New Year, New Structure?
Date: 24/12/2019 | Corporate
As we start a new year with plans for 2020, one of the things we know some of our clients are thinking about is how to grow their business and how to manage the risks associated with that growth.
At some point, all businesses reach a size where they should consider incorporation and we are often asked what the pros and cons are. Whilst every business is different, this is the general advice we give:-
1. Limited Liability
The key point is that running your business through a company gets you limited liability. Unlike being a sole trader, where the business owner takes on all the liabilities, when a business becomes incorporated, an individual shareholder’s liability is limited to the amount he or she has invested in the company.
As a sole trader, your personal assets, such as your house and car can be seized to pay the debts of your business but as a shareholder in a company, you can’t be held responsible for the debts of the corporation unless you have given a personal guarantee (which is to be avoided if at all possible).
2. Companies Don’t Die
As a sole trader, if you die, the business automatically ceases to trade and becomes part of your estate. A company has an unlimited lifespan; it will continue to exist even if shareholders or employees die or leave the business, or if the ownership of the business changes making continuity much simpler.

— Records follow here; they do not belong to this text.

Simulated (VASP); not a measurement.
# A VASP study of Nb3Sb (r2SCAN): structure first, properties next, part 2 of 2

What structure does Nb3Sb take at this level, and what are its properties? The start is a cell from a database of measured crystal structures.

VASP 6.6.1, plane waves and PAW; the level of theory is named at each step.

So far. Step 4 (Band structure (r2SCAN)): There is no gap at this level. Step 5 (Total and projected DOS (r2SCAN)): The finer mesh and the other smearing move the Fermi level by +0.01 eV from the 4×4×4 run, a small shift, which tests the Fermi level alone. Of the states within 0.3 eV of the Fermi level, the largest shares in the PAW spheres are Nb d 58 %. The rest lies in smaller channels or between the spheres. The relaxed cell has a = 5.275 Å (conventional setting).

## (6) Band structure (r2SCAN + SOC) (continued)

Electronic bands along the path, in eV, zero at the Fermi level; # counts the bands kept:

3. Raising Money is Easier
It is easier for a company to raise money, which in turn may allow your business to grow and develop more quickly. A company can borrow and incur debt just like an individual can but it can also sell shares to raise equity capital, a big advantage because equity capital generally does not have to be repaid and incurs no interest. Of course, by issuing shares to other people, you are reducing your percentage of ownership of the company and taking other people’s money always comes with strings attached but a corporate structure does give you that option.
4. Income Flow
If you incorporate you can determine when you personally receive income which can be a big tax advantage. Instead of getting your income when it’s received as you do as a sole trader, being incorporated allows you to take your income either by way of dividend, salary or bonus at a time suitable to you and do some tax planning.
5. Income Splitting
Companies pay dividends to their shareholders from the company’s earnings. A shareholder does not have to be actively involved in the business activities to receive dividends. Your spouse and/or your children could be shareholders in your company and receive dividends on the shares they own, giving you the opportunity to redistribute income from family members in higher tax brackets to family members with lower incomes that are taxed at a lower rate.
6. Increased Business?
Being a limited company may increase your business, as many people perceive companies as being larger and more stable organisations than unincorporated businesses. Many companies and public bodies will only do business with limited companies, because of liability and reputational issues so being incorporated might allow you to access a new customer base.
Incorporating your business is something worth thinking about. A new structure might make 2020 an even happier new year.